CH: So how did you arrive at that decision to add your name or your signature to the Globe and Mail letter?

SA: I mean, it was just the right thing to do. We have often had good discussions about what is the right role of management in these sorts of situations. And for me, personally, I believe that many people who work with us need to understand our purpose and our values as individuals.

When something happens in the world that we believe we need to speak out on, we’ll often post something that is meaningful, authentic and that reflects our values.

So, in this case, when someone called me and said, would you put your name to this, I gave it a read and thought, well, what could be a better use of my limited amount of influence? I was happy to do it.

CH: Is that the first time you’ve done something like that? To speak out or add your name to a statement on an international or global issue?

SA: No, no. I often, through my LinkedIn, through my Instagram, through any of my social media accounts, will speak out on issues that matter. Again, I’m not necessarily speaking for a corporate body, but when something touches my soul and I am educated about it and it’s meaningful to me, I’ll absolutely comment on it.

There’s no policy of commenting, by the way, no policy to always say something or never say something. It really is a judgment call, particularly if I’m hearing our teams speak about something. And you know, then we’ll often have a discussion.

One of the most unique aspects of Arteria is that we have a culture that we work on together as a company on a weekly basis. It’s quite a unique organizational construct that allows us to have discussions like this.

And really, it’s not that we get every issue right. I mean of course we’re trying to get it right, but the goal is not necessarily to say the “right thing” all the time. The goal is to have authentic discussions with our teams about what they may be feeling in their hearts or carrying with them. We want to make space for people to feel that they can bring their whole selves to work in a really authentic manner.

CH: Was this issue different from others in terms of how your team responded? Do more people who work with you have a connection to that region, have stronger views about Israeli and Palestinian causes than they do about Russia and Ukraine, for example?

SA: No. For us it wasn’t any different. I happen to be proud and Jewish, and people know that about me.

And so I think to some extent there may have been an expectation that this was different for me.

But the truth is I am pretty attuned to what’s going on in the world and often we’ll try and make space for our team.

Our team is very multicultural. It’s overwhelmingly diverse from all walks of life, and that includes different genders, races, religions, etc. So, we don’t come to this as a homogeneous culture. Really, for us, it’s just about being hyper respectful and making space for people to have authentic conversations, because in truth many will say there’s no place in their job or in the boardroom for these sorts of opinions.
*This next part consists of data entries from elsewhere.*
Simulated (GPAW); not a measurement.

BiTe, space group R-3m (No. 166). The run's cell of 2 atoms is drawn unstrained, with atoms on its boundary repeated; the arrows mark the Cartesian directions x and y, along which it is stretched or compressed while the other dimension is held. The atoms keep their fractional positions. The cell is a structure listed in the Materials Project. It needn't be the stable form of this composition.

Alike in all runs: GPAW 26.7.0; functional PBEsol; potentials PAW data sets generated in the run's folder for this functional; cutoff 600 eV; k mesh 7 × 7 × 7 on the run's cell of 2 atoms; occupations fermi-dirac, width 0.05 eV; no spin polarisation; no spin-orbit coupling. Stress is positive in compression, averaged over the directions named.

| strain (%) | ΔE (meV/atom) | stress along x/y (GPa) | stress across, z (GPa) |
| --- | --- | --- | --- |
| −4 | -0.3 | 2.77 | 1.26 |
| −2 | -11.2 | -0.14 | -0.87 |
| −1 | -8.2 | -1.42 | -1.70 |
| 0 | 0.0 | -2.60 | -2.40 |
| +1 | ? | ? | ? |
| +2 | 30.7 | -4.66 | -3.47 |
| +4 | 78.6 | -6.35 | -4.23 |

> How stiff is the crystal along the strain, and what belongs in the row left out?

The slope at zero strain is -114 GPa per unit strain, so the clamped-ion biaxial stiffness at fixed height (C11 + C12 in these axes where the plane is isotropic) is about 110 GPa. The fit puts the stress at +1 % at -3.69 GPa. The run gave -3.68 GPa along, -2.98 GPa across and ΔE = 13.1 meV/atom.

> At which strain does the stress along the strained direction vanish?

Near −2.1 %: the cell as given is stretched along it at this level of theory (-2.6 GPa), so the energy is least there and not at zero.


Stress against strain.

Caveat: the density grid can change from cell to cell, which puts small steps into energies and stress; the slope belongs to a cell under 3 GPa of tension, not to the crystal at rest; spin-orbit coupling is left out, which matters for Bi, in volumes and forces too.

I think that people come to work with what’s going on in the world in their heart. To not make space for that, I think, is a critical misstep. Not doing so can be the cause of real risk items for our business, like attrition, like recruitment fees. I mean it’s a business issue in my point of view, to be both diverse and to put our values first.

CH: What kind of feedback did you get? For example, did you expect you might have some people applauding you for being part of the statement, or did you worry that some people would say, look, I don’t think you should have said anything.

SA: Well, I suppose I’m always open to feedback and I don’t always say the right thing, so there’s always a possibility that people will come out and say that was wrong and I was keenly aware that that might be a challenge.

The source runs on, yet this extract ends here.